Today

Shiny app showcase:

All of you did a great job in HW3. A few samples:

Checklist on your resume/cv

Source: taken from CrowdFlower.

A data scientist is someone who is better at statistics than any software engineer and better at software engineering than any statistician.

  • Git/GitHub (give your GitHub handle)
  • Tidyverse
  • Data visualization (ggplot2, shiny)
  • SQL databases (PostgreSQL)
  • Rcpp, parallel computing
  • HPC (if you use Hoffman2)
  • Cloud computing (GCP, AWS?, Azure?)
  • Deep learing with Keras+TensorFlow+GPU (PyTorch and Caffe are friendlier for research)
  • Frontend development (shiny, web app)

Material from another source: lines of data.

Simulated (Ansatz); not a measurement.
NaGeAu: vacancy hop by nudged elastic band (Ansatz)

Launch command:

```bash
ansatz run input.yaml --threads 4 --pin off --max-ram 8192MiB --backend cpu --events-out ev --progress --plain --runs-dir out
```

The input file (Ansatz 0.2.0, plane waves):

  • Make your GitHub repo biostat-203b-2020-winter public (after Mar 21) and show your work to back your resume. Feel free to modify the reports even after this course. You can make your GitHub repository into a webpage by using GitHub Pages.

  • Use these tools in your daily work: use Git/GitHub for all your homework and research projects, write weekly research report using RMarkdown, give presentation using ggplot2 and Shiny, write blog/tutorial, …

What’s not covered

  • Machine/statistical learning methods. Familiar with methods in Elements of Statistical Learning and software, e.g., scikit-learn. Biostat 285 (Advanced Topics: Recent Developments) in 2020 spring quarter.

    For non-statistician/biostatistician, I recommend An Introduction to Statistical Learning: With Applications in R, which is less technical and more application focused.

  • Algorithms. Spring quarter’s Biostat 257 will cover numerical linear algebra and numerical optimization algorithms.

  • Public health applications.

  • Be open to languages. Python is a more generic programming language and widely adopted in data science. JavaScript is dominant in web applications. Scala is popular for implementing distributed programs. Julia is attractive for high performance scientific computing.